TRAINS: David Lassen

Thursday morning rail news:

NJ Transit cancels trains, expands PTC testing as deadline looms
NJ Transit has expanded positive train control testing this week, cancelling dozens of trains in an effort to complete PTC installation by the end of the year — a deadline the Federal Railroad Administration says it is in danger of missing. NJ.com reports that 63 trains did not operate Monday and Wednesday on the commuter agency’s Northeast Corridor, North Jersey Coast and Raritan Valley lines, as PTC is tested with empty trains prior to the start of revenue service demonstration, the final step in the testing process. An NJ Transit spokeswoman told the news site that the unoccupied trains are being used for PTC testing because ridership remains at just 20% of normal levels. The FRA said in a quarterly update issued Tuesday that NJ Transit and New Mexico’s Rail Runner Express are at risk of missing the Dec. 31 deadline [see “FRA says just two commuter lines remain at risk of missing PTC deadline,” Trains News Wire, Aug. 12, 2020].

California town says high speed rail project could cost it millions in mitigation
The Central California community of Wasco is taking aim at the state’s high speed rail project, saying the city faces millions of dollars in mitigation efforts and could lose Amtrak service as a result. The Bakersfield Californian reports that the city issued a lengthy press release Wednesday saying it could face $5 million to $6 million to demolish a housing complex that has been vacated because of the high speed rail construction. The California High Speed Rail Authority paid to relocate residents but has rejected the city’s request to mitigate demolition costs, city officials say. They also say the authority has failed to address “health and environmental impacts” of the project, and that the authority wants Amtrak service discontinued, which would force Wasco residents to use bus service or autos to access rail travel. The city of 25,000, 24 miles northwest of Bakersfield, has created a web page that it says documents the impact of the project.

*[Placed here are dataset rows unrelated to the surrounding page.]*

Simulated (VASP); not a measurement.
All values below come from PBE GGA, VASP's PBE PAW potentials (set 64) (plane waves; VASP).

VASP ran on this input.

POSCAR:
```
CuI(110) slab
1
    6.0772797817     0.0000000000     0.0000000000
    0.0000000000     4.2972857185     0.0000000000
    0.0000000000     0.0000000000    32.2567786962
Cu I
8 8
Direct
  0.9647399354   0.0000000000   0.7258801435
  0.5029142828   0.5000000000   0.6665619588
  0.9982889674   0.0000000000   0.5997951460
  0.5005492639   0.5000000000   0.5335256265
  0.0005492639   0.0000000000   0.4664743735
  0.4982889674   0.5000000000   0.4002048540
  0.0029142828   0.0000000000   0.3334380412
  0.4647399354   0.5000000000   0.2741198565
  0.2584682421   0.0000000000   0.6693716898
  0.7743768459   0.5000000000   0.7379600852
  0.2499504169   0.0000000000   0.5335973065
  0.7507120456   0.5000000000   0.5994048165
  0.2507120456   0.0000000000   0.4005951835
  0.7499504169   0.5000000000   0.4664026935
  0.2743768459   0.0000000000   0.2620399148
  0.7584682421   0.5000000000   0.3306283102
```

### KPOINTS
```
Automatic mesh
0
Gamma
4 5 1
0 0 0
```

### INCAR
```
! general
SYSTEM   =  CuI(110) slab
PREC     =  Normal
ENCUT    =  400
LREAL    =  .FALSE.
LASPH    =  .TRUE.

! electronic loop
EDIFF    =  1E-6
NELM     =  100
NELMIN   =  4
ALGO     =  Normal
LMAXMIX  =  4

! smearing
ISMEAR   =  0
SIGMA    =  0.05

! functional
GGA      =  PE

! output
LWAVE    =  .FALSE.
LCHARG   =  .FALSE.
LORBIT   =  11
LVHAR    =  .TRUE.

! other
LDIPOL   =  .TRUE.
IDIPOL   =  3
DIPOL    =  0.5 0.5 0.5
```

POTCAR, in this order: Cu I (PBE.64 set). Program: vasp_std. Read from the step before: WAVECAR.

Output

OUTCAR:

UP gets OK for Tempe bridge reconstruction
An Arizona regulatory agency has given Union Pacific the go-ahead to rebuild the section of a Tempe bridge that collapsed as a result of a late-July derailment and fire after the railroad modified its original plan. The Associated Press reports the Arizona Corporation Commission approved the plan after UP agreed to eliminate a piling in the median of the four-lane Rio Salado Parkway. Instead, it will use a prefabricated span that crosses the entire roadway. UP has previously said it could complete reconstruction of the bridge over Tempe Town Lake by Friday. A portion of the bridge dating to 1912 collapsed as a result of the accident on the branch line connecting Phoenix to UP’s Sunset Route main line [see “UP hit by derailment, fire, partial bridge collapse …,” Trains News Wire, July 29, 2020].